The Jungle Book: Mango Lassi Drink Recipe 🥁🥁🥁🥁

Year Released: 2016
Directed by: Jon Favreau 
Starring: Neel Sethi, Ben Kingsley, Bill Murray, Scarlett Johansson, Idris Elba, Lupita Nyong’o
(PG, 111 min.)
Genre:
Action and Adventure, Kids and Family 

“Let go of your fear now and trust in me.”  The snake, Kaa

A celebration of life for the whole family, a near perfect cast, and astonishingly, real looking computer generated animals that teach and delight.  What more could you ask for?

Your kids or grandkids are sure to love this reinvention of Kipling’s The Jungle Book, but then they might be as easily entertained by something as mediocre as The Angry Birds, too.  The difference is that you will find this film entertaining as well, and it teaches some very good life lessons, too.

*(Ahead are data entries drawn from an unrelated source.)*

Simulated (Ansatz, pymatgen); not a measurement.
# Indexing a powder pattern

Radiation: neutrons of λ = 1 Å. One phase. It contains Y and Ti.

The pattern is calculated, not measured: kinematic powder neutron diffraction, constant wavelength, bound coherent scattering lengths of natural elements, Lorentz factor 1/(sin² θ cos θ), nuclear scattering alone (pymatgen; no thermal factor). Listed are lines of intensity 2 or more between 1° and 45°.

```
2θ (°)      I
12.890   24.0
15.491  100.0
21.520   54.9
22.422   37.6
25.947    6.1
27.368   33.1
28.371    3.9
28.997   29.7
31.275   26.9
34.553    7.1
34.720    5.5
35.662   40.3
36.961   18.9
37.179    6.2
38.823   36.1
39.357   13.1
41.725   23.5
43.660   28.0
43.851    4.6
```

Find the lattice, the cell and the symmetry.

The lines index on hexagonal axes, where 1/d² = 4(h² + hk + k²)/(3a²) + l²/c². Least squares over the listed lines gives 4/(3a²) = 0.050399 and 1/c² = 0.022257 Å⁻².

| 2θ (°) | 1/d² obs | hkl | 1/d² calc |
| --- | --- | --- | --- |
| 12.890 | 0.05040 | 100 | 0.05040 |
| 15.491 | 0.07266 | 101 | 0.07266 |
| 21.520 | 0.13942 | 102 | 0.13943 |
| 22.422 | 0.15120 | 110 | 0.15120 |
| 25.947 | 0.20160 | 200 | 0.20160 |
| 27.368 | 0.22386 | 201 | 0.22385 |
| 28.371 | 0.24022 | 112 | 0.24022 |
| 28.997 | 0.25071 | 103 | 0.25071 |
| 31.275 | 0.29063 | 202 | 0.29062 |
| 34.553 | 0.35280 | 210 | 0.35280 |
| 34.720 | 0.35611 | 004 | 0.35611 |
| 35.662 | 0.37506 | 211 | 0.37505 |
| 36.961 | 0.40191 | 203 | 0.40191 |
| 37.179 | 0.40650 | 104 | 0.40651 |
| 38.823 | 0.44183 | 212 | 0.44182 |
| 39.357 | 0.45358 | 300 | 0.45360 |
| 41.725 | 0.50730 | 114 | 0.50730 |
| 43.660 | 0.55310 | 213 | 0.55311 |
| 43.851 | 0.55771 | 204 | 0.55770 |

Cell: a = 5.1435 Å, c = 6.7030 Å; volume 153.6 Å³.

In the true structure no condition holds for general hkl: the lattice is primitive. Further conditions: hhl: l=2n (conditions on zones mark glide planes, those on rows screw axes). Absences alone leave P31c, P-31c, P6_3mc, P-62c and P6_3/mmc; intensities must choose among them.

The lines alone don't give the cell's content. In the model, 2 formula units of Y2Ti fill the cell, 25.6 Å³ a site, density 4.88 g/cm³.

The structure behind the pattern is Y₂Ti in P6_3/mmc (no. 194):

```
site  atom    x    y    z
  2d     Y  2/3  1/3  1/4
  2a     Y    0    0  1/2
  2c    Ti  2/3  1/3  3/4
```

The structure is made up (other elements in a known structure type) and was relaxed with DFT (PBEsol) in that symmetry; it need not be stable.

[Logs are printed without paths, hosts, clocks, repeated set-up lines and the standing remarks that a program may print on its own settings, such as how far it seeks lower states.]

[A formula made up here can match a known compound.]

Am I the only one to notice that it is now children’s films that give us the insight into human nature that we used to expect from all films?  So many current adult films are skewed to present politically correct narratives that they often become joyless screeds that scold as often as they entertain.

You’ll find very little scolding in this Disney adventure, and without ever being preachy, it gives some excellent and often neglected lessons of life.

Evil exists and it cannot be explained away.  The tiger Shere Khan, with the formidable Idris Elba lending him gravitas, is almost pure malice.  His undying revenge for the child of the man who scarred him with fire is an unquenchable thirst. His evil nature is never rationalized or justified as is the case with many other villains in contemporary film.  Khan kills without remorse to lure Mowgli (Neel Sethi) back into the jungle and into his clutches, and even toys with the now orphaned wolf brother cubs. 

It is not enough to break his truce with the wolf pack and kill their wise ruler, Akela, but he relishes in coopting the cubs’ favor. “I think they like me,” he tells Raksha (Lupita Nyong’o), their wolf mother.

Goodness also exists, and it must always be vigilant.  Bagheera (Ben Kingsley), the black panther who finds the toddler Mowgli and gives him to the she wolf to raise, continues to instruct the man cub.  That the panther and wolves protect Mowgli, while the tiger wants his blood, is never really explained, just as the existence of goodness seems to exist without rational explanation either.  Yet those following the path of goodness must ever be looking over their shoulder, too.  And Mowgli learns to run from evil when he must in daily practice with the panther playing the predator.

“If you can't learn to run with the pack, one of these days you'll be someone's dinner, ” Bagheera instructs the boy.

Natural fear is healthy, and trust should not be given lightly.  This important lesson is almost fatal for Mowgli when the hypnotic snake Kaa lures him with her sweet words.  Her seductive voice finds perfection in Scarlet Johansson, as she slowly entwines herself around the sleepy boy.  Kaa’s promises ring as false as many that children will face in this increasingly dangerous world. 

This visual picture of the snake coiled around Mowgli will reinforce the warning of the sweet words of manipulation.

“Let go of your fear now and trust in me.” 

Kaa, the soft-spoken serpent of The Jungle Book is an inoculation against such siren songs. 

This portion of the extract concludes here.